Representations
In PyKEEN, a pykeen.nn.representation.Representation
is used to map
integer indices to numeric representations. A simple example is the
pykeen.nn.representation.Embedding
class, where the mapping is a simple
lookup. However, more advanced representation modules are available, too.
Message Passing
Message passing representation modules enrich the representations of
entities by aggregating the information from their graph neighborhood.
Example implementations from PyKEEN include
pykeen.nn.representation.RGCNRepresentation
which uses RGCN layers for
enrichment, or pykeen.nn.representation.SingleCompGCNRepresentation
,
which enrich via CompGCN layers.
Another way to utilize message passing is via the modules provided in pykeen.nn.pyg
,
which allow to use the message passing layers from PyTorch Geometric
to enrich base representations via message passing.
Decomposition
Since knowledge graphs may contain a large number of entities, having independent trainable embeddings for each of them may result in an excessive amount of trainable parameters. Therefore, methods have been developed, which do not learn independent representations, but rather have a set of base representations, and create individual representations by combining them.
Low-Rank Factorization
A simple method to reduce the number of parameters is to use a low-rank
decomposition of the embedding matrix, as implemented in
pykeen.nn.representation.LowRankEmbeddingRepresentation
. Here, each
representation is a linear combination of shared base representations.

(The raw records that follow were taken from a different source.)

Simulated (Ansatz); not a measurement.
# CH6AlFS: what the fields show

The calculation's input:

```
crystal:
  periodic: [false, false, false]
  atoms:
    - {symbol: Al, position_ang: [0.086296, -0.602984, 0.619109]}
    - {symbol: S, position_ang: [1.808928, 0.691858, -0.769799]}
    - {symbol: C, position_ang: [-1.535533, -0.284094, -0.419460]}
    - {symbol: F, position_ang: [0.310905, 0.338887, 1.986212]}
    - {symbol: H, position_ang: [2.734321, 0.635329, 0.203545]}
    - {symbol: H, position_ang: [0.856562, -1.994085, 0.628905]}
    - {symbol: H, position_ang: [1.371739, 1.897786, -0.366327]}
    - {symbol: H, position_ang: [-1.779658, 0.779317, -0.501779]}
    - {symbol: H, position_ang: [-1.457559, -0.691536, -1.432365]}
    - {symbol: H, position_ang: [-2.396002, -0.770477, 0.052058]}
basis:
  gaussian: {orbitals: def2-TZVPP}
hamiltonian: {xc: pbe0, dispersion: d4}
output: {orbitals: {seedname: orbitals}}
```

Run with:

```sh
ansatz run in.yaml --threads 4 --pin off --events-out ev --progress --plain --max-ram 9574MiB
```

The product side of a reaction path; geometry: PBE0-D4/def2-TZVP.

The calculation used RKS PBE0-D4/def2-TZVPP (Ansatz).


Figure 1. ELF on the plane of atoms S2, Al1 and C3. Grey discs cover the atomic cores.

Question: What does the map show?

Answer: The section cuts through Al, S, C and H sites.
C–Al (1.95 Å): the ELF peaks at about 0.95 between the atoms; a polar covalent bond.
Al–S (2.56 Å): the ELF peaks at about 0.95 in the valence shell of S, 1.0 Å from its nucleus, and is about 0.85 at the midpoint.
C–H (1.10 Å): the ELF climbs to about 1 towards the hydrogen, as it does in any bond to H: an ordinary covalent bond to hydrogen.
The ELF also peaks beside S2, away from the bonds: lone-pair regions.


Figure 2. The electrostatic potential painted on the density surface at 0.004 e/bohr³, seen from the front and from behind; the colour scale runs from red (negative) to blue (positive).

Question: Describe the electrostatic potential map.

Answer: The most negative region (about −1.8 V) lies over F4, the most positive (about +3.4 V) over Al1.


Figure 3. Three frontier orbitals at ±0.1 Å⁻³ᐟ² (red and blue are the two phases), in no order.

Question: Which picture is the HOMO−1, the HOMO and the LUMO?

Typically, the number of bases is chosen smaller than the dimension of
each base representation.
NodePiece
Another example is NodePiece, which takes inspiration
from tokenization we encounter in, e.g.. NLP, and represents each entity
as a set of tokens. The implementation in PyKEEN,
pykeen.nn.representation.NodePieceRepresentation
, implements a simple yet
effective variant thereof, which uses a set of randomly chosen incident
relations (including inverse relations) as tokens.
Text-based
Text-based representations use the entities’ (or relations’) labels to
derive representations. To this end,
pykeen.nn.representation.TextRepresentation
uses a
(pre-trained) transformer model from the transformers
library to encode
the labels. Since the transformer models have been trained on huge corpora
of text, their text encodings often contain semantic information, i.e.,
labels with similar semantic meaning get similar representations. While we
can also benefit from these strong features by just initializing an
pykeen.nn.representation.Embedding
with the vectors, e.g., using
pykeen.nn.init.LabelBasedInitializer
, the
pykeen.nn.representation.TextRepresentation
include the
transformer model as part of the KGE model, and thus allow fine-tuning
the language model for the KGE task. This is beneficial, e.g., since it
allows a simple form of obtaining an inductive model, which can make
predictions for entities not seen during training.
from pykeen.pipeline import pipeline
from pykeen.datasets import get_dataset
from pykeen.nn import TextRepresentation
from pykeen.models import ERModel
dataset = get_dataset(dataset="nations")
entity_representations = TextRepresentation.from_dataset(
triples_factory=dataset,
encoder="transformer",
)
result = pipeline(
dataset=dataset,
model=ERModel,
model_kwargs=dict(
interaction="ermlpe",
interaction_kwargs=dict(
embedding_dim=entity_representations.shape[0],
),
entity_representations=entity_representations,
relation_representations_kwargs=dict(
shape=entity_representations.shape,
),
),
training_kwargs=dict(
num_epochs=1,
),
)
model = result.model
We can use the label-encoder part to generate representations for unknown entities with labels. For instance, “uk” is an entity in nations, but we can also put in “united kingdom”, and get a roughly equivalent vector representations
entity_representation = model.entity_representations[0]
label_encoder = entity_representation.encoder
uk, united_kingdom = label_encoder(labels=["uk", "united kingdom"])
Thus, if we would put the resulting representations into the interaction function, we would get similar scores
# true triple from train: ['brazil', 'exports3', 'uk']
relation_representation = model.relation_representations[0]
h_repr = entity_representation.get_in_more_canonical_shape(
dim="h",
indices=torch.as_tensor(dataset.entity_to_id["brazil"]).view(1),
)
r_repr = relation_representation.get_in_more_canonical_shape(
dim="r",
indices=torch.as_tensor(dataset.relation_to_id["exports3"]).view(1),
)
scores = model.interaction(
h=h_repr,
r=r_repr,
t=torch.stack([uk, united_kingdom]),
)
print(scores)
As a downside, this will usually substantially increase the computational cost of computing triple scores.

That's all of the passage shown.